The two main positive things I’ve heard about Sarah Palin from conservatives, reflecting the current mishmash of contradictions that is the McCain platform, is that like McCain she takes on big oil while also loving oil drilling. What does that mean? Gregg Erickson from the Anchorage Daily News explains:
Silver Spring, Md.: You say she “took on” the oil companies, but that she favors drilling in the Arctic Wildlife Refuge. In what ways did she stand up to Big Oil, and in what ways might she be in their pocket?
Gregg Erickson: She is strongly in favor of oil development. She just wants the state to get a bigger share of the profits, and wants the companies to develop their Alaska resources faster than the companies consider profitable or prudent.
Meanwhile, energy issues are the one area of substantial national concern that Palin seems to have some real background in. But my general sense is that when people talk about an “energy issue” or crisis or problem, that they’re not trying to say that current policy doesn’t work well enough for oil producing regions of the world. Maybe I’m wrong.
As John McCain travels to do a gimmicky appearance on a Gulf of Mexico oil rig to argue that oil companies should be given greater freedom to wreak environmental havoc and damage coastal economies in the name of enhanced production, can we recall that it was just two weeks ago that the McCain campaign released an add touting him as the right guy to “battle big oil.”

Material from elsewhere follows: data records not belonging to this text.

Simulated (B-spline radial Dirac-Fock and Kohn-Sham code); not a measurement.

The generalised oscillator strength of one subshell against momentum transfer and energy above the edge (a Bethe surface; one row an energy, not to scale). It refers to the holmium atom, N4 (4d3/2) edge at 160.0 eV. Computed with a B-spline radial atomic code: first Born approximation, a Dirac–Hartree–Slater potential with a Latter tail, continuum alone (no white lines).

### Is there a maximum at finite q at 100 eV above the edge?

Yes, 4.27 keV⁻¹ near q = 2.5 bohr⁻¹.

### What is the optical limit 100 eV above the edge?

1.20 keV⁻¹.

I understand that McCain’s changed positions on a lot of issues over the past ten years — often twice — but this here is like an insta-contradiction. What’s he going to battle big oil about? Climate and energy really was an issue where McCain had put meaningful distance between himself and GOP orthodoxy as of two or even one years ago, but now he’s completely walked away from that legacy and nobody seems to be asking him what happened to the McCain who used to think reducing carbon emissions was worth battling big oil over.